Former Breitbart editor and co-host Raheem Kassam agreed, saying that it was time for Lindell to show his evidence. Some of his own supporters were using "colorful language," Kassam said, out of frustration that the case hadn't been proven. "Yeah, I think a lot of people who have been following on a day-to-day basis are really keen to get the data and all the evidence upfront," he added.

Bannon suggested that Lindell's event had been mismanaged, but predicted a big data reveal on the second day — which did not happen. "I would have done it differently," he said. "Mike is his own guy. I understand. It's his show. I would have come out and overwhelmed immediately with packet captures and data and show, hey, here's what I got, pull the camera back and then frame it and then continue." 

In a final swipe, Bannon said that Lindell's decision to show the same "movie" four times during the so-called symposium was not helpful. "I think this is a mistake," he said. "I don't think they should play this movie again. I want to be brutally frank. You've laid a theory of the case out here that's very powerful, but in laying that case out, you've got to bring the receipts."

Salon's attempt to interview Bannon at Lindell's South Dakota event was unsuccessful. 

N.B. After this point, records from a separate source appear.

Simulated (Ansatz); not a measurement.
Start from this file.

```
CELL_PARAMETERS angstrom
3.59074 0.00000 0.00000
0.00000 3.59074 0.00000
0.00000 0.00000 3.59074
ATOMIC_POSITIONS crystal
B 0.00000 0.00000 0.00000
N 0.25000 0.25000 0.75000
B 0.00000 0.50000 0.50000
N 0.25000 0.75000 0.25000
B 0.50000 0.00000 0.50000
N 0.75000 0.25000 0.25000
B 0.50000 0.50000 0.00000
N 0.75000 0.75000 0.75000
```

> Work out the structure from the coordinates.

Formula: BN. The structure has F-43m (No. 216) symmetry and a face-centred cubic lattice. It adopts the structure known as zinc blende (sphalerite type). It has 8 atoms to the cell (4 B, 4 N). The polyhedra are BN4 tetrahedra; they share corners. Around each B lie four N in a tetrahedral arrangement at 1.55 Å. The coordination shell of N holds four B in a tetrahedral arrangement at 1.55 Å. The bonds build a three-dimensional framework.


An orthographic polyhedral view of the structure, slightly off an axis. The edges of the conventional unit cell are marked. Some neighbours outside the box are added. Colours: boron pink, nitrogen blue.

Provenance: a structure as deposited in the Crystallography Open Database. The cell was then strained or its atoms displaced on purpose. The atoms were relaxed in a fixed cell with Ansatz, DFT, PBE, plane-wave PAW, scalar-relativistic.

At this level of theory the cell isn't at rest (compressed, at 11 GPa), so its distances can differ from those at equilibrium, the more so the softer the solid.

Both Stone and Bannon have at various times hawked or promoted Lindell's products, including sheets, pillows and dog beds. They now appear to be tiptoeing away from Lindell's extravagant and utterly unproven claims, although both have arguably benefited from proximity to the MyPillow guy's estimated $300 million net worth. 

Lindell didn't return a request for comment from Salon, perhaps still convinced this publication is staffed with undercover antifa agents.